Let’s Educate Audiences About Documentary Films!
How did you become a producer specialising primarily in documentary filmmaking?
I got into filmmaking through documentaries. After graduating from university with a Masters in French Philology, Italian Philology and Culture Management, I went into business and soon discovered that I prefer culture. I started working at a film production company and, after hearing a lecture, applied for Eurodoc, an international workshop for documentary producers. It was then, when I first saw incredible documentaries made for the big screen, that I fell in love with documentary filmmaking. After that it was a long road, of course, until I got to make films — I founded Éclipse Film in 2011.
How do you choose your projects? What do you look for when you hear pitches from directors?
The most important thing is whether I can embrace and identify with the story, otherwise I wouldn’t be able to represent it. Every documentary is a challenge that spans several years. Even Easy Lessons, for which we received financing through the National Film Fund’s Incubator Program, presented many road blocks and new developments along the way. I have to be able to fight for a film wholeheartedly. And then there are budgetary constraints and time limits, of course, which also determines how many projects we’ll be able to juggle at the same time.
Yes, but the same goes for the production manager, or anyone in the crew, really. We simply don’t have the resources to have a different person for each and every task. For example, with A Women Captured, the director [Bernadett Tuza-Ritter] shot the whole film by herself. Multitasking is an inherent part of documentary filmmaking. Sure, we usually have a treatment as a starting point, but with a doc, where you follow someone for a prolonged period of time, you just can’t write a whole script. A story takes shape as it is being developed and is finalised during editing; and I’m there for the whole ride. A producer has much more of a creative role, with a strong personal and working relationship with the director. It’s my responsibility to resolve legal problems and protect the film, while at the same time guarantee the safety of the subjects, see to it that no one takes advantage of them and that they won’t regret making the film.
Is it difficult to decide when a documentary’s story has run its course and when it’s time to end it, knowing that an interesting event might be just around the corner?
There are directors who’d love to shoot forever, and I have to be smart about saying: okay, we have to finish it now. We cannot go over the budget, and post-production is not cheap, and editing always takes longer than it does with a feature film — we have to build a story from 100 or 200 hours’ worth of footage, without a scripted shot list. We have constant discussions from the get-go about where the story is heading, how we can build a narrative, what would an optimal endpoint be and when we can expect it to come true.

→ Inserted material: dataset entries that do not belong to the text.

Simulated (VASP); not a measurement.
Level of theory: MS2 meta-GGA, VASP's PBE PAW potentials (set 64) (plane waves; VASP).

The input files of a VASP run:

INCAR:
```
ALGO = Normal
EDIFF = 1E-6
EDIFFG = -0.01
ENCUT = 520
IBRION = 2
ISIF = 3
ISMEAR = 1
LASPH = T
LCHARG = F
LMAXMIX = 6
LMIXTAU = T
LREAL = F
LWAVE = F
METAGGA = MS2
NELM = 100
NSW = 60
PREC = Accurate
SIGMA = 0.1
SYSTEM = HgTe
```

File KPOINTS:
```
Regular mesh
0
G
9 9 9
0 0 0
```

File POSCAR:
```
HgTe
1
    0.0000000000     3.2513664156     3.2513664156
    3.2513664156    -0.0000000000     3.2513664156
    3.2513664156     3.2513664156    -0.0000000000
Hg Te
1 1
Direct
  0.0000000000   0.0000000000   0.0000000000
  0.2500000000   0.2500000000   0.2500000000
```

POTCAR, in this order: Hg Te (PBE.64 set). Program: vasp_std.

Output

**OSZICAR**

How many sources can you draw the budget from for a documentary film?
Well, in Hungary there’s the Hungarian National Film Fund which supports feature-length films intended for theatrical release. There’s a TV fund called MTVA Mecenatura; the TAX incentive; and HBO Europe, which is extremely important for documentaries. What makes it a bit more complicated is that it’s not really possible in Hungary to combine these different financing sources, and during the planning or development phase we often have to prove that our film is not only for TV, but that it has a place in movie theatres as well. There are also international sources: for our Hungarian–Bhutanese production, The Next Guardian, we successfully applied for Creative Europe MEDIA funding from the EU and we had help from the IDFA Bertha Classic Fund, which supports projects from developing countries, and the IDFA Bertha Europe Fund for European co-productions. We also resorted to crowdfunding and had KRO-NCRTV as our co-producer from the Netherlands.
It’s a confluence of many different forces. The three films you’ve just mentioned were all distributed by ELF Pictures, a company dedicated not only to distribute but also to produce documentaries. They spend a lot of time and energy bringing these films to theatres so that more people can see them. Soldivision also represents films in alternative distribution, bringing The Next Guardian to cinemas, for example. We had to bring a few high-quality docs to the table to convince them that they are worth showing on the big screen. At the same time, we have to educate audiences and try to get them accustomed to seeing documentaries in movie theatres, because it can be a wonderful experience. There is still a misconception about docs being boring, and my hope is that we can eradicate that.
Can you tell me about your future projects?
Sure. We have Above the Line by Anikó Mária Nagy, which is about a mother and her two daughters who are professional swimmers and about cultivating talent from the viewpoint of a parent. Liquid Gold by Tamás Almási is about the Aszú from Tokaj seen through the work of three winemakers; it will be premiered later this year, followed by cinema release. Our Father, co-directed by Márton Vízkelety and myself, is the story of a Catholic priest who decides to renounce his vows and abandon his profession to assume the responsibility of having a family. And Wardens of Memory, by Klára Trencsényi, is about a rapidly evaporating Jewish community in Cochin, India, and those who want to preserve its memory for the next generations. We’re also developing two features: Beauty Queen by Áron Mátyássy, which is based on a real, tragic story from the 1980s, and Recordings, by Diana Groó, a formally experimental project about an infamous blood libel from the 19th century. This last project is part of this year’s ScripTeast, and the last rounds of pitching will happen at Cannes, which we’re very excited about it.